The Deputy Prosecutor of the International Criminal Court (ICC) has argued that trial judges have the powers to compel a witness to testify before the court, something defense lawyers contested saying only witnesses who voluntarily appear before the court can testify.
Kenya’s Attorney General on Friday cautioned Trial Chamber V(a) against issuing an order to compel witnesses to testify, arguing such an order would be like re-writing the Rome Statute that is the ICC’s fundamental law.
The judges of Trial Chamber V(a) on Friday sought clarifications and further legal arguments during a status conference to discuss an application the prosecution made to the chamber to compel seven witnesses to testify before it. In the December 5 application, the prosecution told the judges that during the course of last year seven witnesses recanted their statements or simply stopped communicating with the Office of the Prosecutor. The prosecution said in its application that all seven are presently living in Kenya.

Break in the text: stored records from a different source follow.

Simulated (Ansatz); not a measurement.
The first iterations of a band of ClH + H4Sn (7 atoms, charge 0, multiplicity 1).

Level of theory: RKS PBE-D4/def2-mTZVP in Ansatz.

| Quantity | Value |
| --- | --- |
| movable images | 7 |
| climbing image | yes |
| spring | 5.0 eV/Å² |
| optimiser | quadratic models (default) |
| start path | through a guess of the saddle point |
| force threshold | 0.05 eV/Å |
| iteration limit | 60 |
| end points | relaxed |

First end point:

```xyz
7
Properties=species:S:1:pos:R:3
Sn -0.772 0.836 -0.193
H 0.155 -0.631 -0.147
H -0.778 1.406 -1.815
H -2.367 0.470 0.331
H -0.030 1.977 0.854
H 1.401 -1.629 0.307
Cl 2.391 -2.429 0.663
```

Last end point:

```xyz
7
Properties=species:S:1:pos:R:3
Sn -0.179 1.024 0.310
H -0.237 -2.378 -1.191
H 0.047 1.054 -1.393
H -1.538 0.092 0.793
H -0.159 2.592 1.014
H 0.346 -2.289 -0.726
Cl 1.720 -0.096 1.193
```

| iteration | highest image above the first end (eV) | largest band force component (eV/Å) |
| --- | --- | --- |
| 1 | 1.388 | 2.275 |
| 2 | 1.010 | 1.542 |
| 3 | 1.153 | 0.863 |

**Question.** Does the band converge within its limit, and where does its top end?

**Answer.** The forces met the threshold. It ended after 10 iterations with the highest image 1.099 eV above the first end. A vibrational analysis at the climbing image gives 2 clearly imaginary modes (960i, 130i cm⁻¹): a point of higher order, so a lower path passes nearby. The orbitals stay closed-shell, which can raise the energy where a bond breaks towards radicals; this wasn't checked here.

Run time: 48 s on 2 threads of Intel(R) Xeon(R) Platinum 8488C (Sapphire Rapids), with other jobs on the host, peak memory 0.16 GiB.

Kenyan Attorney General Githu Muigai was invited to the status conference to make contributions as a friend of the court. Muigai told the court that if the chamber was to issue orders to compel the witnesses to testify via video link he would not be able to act on it. He said that Kenyan law does not have any provision that allows him to do so.
Muigai also argued that Article 93 of the Rome Statute and most of its subsections were clear that a state party, such as Kenya, would provide assistance to the court in the case of a witness who is voluntarily appearing before the court. He gave the example of a witness who may have a problem getting travel documents to go to The Hague.
Muigai argued that a provision in Article 93 that could be interpreted to mean a witness could be compelled to testify before the ICC was a general provision and did not override the other more specific provisions in Article 93.
In our reading of the treaty, the treaty requires voluntary appearance of witnesses whether sitting here [in The Hague] or at any other venue,” Muigai said.
Earlier in the day Deputy Prosecutor James Stewart had argued that the orders the prosecution was seeking could be given on the basis of the trial chamber’s discretionary powers under the Rome Statute and the provision in Article 93 that said a state party can provide any other assistance to the court.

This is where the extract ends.